Escape Velocity

The futurist Ray Kurzweil, author of “The Singularity is Near” describes his idea of escape velocity as that point in time when for every year you live, science will make another year of life possible for you.  The essential idea is that at some point humans will reach the theoretical and practical ability to live forever.  While this sounds good on the surface there are all sorts of practical problems that will have to be solved along the way.  One of those is how do you pay for never ending existence?  (For others please watch the 1970’s movie “Logan’s Run” but I digress).

A similar idea occurs to me in the financial realm. Is it possible to reach a point where you continually attract more resources than ever before, regardless of what you do?

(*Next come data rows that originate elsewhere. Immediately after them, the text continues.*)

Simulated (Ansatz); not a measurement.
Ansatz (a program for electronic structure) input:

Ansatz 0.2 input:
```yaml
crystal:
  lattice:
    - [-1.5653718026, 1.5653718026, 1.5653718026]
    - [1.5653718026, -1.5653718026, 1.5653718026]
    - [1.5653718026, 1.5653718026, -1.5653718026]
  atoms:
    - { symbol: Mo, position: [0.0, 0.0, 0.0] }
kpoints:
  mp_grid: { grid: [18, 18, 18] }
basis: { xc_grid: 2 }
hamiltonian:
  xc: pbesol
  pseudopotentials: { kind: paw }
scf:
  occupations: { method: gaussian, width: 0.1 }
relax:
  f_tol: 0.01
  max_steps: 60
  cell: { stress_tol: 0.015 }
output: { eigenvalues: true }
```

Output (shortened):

I think it is not only very possible but happens with some regularity.  How it happens, and why, aren’t necessarily obvious, but they are no big mystery either.  The secret to financial escape velocity begins with mindset.

Almost everyone believes that virtually everything is scarce.  Water and food are scarce according to Malthus.  Peace is scarce according to the politicians.  Life itself is scarce to most, other than Kurzweil.  And money is scarce according to the gold bugs.  As Peter Diamandis points out in “Abundance: The Future is Better than You Think” none of these things is true, and they are increasingly false unless you believe them to be true, act on that belief and make them real.

The truth about money is that it is essentially limitless. History proves this, without question, as the wealth of the world continues to expand exponentially.  But history also proves that money doesn’t end up in the hands of everyone equally.  No, it has always, and always will, end up in the hands of entrepreneurs.  When you think about history in this way you will see that princes were just enterprising business people!

Increasingly in the modern world it isn’t princes (government) who determine who makes money, it is the entrepreneur.  The entrepreneur is classically defined as “one who takes assets to a higher level of production”.  In other words, one who constantly creates value.  If an entrepreneur never ceases this activity, it is possible to come to the point where his own consumption needs, even though always increasing, are no longer limiting and more and more financial resources are continually being created.  In other words, it becomes a virtual motion machine.

We can see this in people like Jeff Bezos quite easily.  But there are millions of others like this in the world.  What each has in common is the willingness to continually invest, take risk and create value.  At some point they reach escape velocity where their progress is no longer a function of work effort but return on investment.  Escape velocity is possible for anyone.  How about you?